FYI: (This is a follow-up article.)
Recently, Fidelity made a splash by launching two index mutual funds that charge no fees. In some ways, this is huge news, as the zero percent price tag confirms that the price war in asset management fees is truly a race to zero. [ETF Prime Podcast: Fidelity Goes To Zero]
Vanguard, Schwab, and BlackRock now have to decide whether to give up their remaining minuscule fees in the face of direct no-fee competition.
Regards,
Ted
https://www.etf.com/sections/features-and-news/are-fidelitys-free-funds-really-free?nopaging=1
Comments
Normally, a mutual fund (or ETF structured as a mutual fund) reinvests interest and dividends it receives from its portfolio as it receives them. But a UIT like SPY must sit on that cash and distribute it periodically. The only way that cash gets reinvested is when it gets distributed to investors who (through their brokerage programs) purchase more shares of the ETF.

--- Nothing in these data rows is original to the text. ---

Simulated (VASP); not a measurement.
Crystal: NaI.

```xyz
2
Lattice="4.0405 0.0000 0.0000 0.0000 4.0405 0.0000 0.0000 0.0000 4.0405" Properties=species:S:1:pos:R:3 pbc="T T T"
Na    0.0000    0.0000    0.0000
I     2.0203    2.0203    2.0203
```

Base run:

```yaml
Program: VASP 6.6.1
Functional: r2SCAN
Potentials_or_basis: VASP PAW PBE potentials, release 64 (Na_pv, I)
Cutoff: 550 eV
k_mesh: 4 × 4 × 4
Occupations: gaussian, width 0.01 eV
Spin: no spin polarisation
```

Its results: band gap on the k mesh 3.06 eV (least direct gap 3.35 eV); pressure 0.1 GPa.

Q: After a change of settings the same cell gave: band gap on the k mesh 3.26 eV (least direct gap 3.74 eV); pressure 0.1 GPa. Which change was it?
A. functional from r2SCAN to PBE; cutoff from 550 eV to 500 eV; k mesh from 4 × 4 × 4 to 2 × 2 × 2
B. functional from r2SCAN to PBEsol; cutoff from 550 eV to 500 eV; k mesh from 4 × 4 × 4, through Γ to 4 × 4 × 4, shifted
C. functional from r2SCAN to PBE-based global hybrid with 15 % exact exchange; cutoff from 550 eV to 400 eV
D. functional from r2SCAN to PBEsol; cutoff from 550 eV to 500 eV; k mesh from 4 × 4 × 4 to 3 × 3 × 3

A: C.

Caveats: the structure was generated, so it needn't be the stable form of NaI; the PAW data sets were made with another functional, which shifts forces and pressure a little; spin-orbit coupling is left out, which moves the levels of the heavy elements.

Which leads to another distinction between ETFs and mutual funds. When mutual fund holders reinvest dividends, the fund doesn't need to raise the cash - it just keeps the investments in place and adjusts the shareholders' numbers of shares. But the ETF must (as noted in the column) literally distribute the cash. The column implies that this creates a small cash drag (between the time the cash is distributed and it is reinvested by the brokerage). But it omits pointing out the cash flow impact on ETFs from paying "real" dividends that mutual funds largely avoid.
From iShares: None of this is meant to say that mutual funds have fewer cash flow concerns (overall, they're greater because they're receiving share purchases in cash, not in kind), or that they don't have other issues that are smaller or nonexistent with ETFs. Simply that things are not as onesided as ETF columns often make them appear.